'Sanath Jayasuriya' biography review: The blazing bat of Matara

Chandresh Narayanan's book on what made the former Sri Lankan all-rounder the destroyer of bowling attack is a disappointment.
Sanath Jayasuriya
Sanath Jayasuriya

1996. Eden Gardens. Kolkata. World Cup semi-final between India and Sri Lanka. In the run-up to the match, all talk centred on the exploits of Lankan opening pair of Sanath Jayasuriya and Romesh Kaluwitharna. The two, specifically Jayasuriya, had blown away the bowling attack of almost all opponents by audacious stroke play. Every Indian cricket fan—and, no doubt, the Indian team as revealed by Sanjay Manjrekar in his book Imperfect and quoted by author Chandresh Narayanan here - debated animatedly how to get rid of the two openers.
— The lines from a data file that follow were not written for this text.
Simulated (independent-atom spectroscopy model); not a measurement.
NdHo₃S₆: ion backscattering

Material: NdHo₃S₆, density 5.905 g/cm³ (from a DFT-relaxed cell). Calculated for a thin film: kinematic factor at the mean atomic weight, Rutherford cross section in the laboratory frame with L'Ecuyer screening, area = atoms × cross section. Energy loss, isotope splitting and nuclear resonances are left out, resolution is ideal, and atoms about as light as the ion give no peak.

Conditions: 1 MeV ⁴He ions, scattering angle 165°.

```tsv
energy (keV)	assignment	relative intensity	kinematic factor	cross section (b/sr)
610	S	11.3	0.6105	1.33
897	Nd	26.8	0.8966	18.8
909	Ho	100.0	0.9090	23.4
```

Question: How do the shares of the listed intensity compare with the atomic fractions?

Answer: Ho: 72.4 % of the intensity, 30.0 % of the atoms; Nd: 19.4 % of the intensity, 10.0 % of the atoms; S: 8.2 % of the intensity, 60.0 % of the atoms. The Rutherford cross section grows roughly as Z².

The two were dismissed in the opening overs without troubling the scorers much and this was celebrated by the audience and the Indian team as if India had won the World Cup itself. But India lost the match ignominiously with Jayasuriya taking the wicket of Sachin Tendulkar which led to crowd trouble and subsequent loss.

This long introduction was necessary as that match illustrated the aura of Jayasuriya and his impact on the cricketing world. For Indian fan more so as Jayasuriya’s favourite whipping team in the late nineties was India. So, when you pick up Narayanan’s biography of the Matara Mauler, you expect to read about what made Jayasuriya the cricketer he was and how he developed into the destroyer of bowling attacks around the world. Unfortunately, you get only disappointment. Apart from a single sentence repeated a number of times—‘Jayasuriya had powerful forearms because he used to climb coconut trees when he was a child’ -you get no other insight into the Lankan opener’s virtuosity.  

What you get instead is recounting of the highlights of Jayasuriya’s career. So you know that in what game in what year Jayasuriya made the world notice him, where he hit a century, against which opposition he blossomed, etc. But you get no clue to the factors that led Jayasuriya to those heights. The early life—where normally the seeds of future are laid—is dealt with in a rather perfunctory way.

The left-hander opener’s on-pitch chemistry with the pint-sized Kaluwitharana—the partnership that changed the very way that one-day cricket was played earlier—finds meagre words; Arjuna Ranatunga’s role in helping Jayasuriya create a niche for himself just finds a mention; and, interplay between players of the world-conquering Lankan team finds no place at all.    

To make matters worse, the narration moves up and down decades in such a chaotic way that at some places it becomes difficult to recollect what one had read a page earlier. Not only that, many events and descriptions are repeated through chapters making the muddle more muddled. The last three chapters are devoted to Jayasuriya’s political career and his small forays into the entertainment world. These pages do help the reader get an idea about how cricket and politics are enmeshed in the island nation. But this is somewhat interesting because a non-Lankan reader would have not known much about the politics of cricket in Lanka and Jayasuriya’s role in it.

These chapters though suffer from the same malaise that afflicts the cricketing section, they seem to have been put on paper in bullet points and then expanded later. The best part of the book is the poem right at the beginning of the book, titled ‘The Cyclone Sanath’ by Renuka. It is a beautiful poem that describes the Matara Mauler’s cricketing exploits in Singapore. But it too hangs as a free strand and is placed under no context; the author does not even explain who is Renuka, whose poem spreads over the first five pages of the book. Therein lies the tale!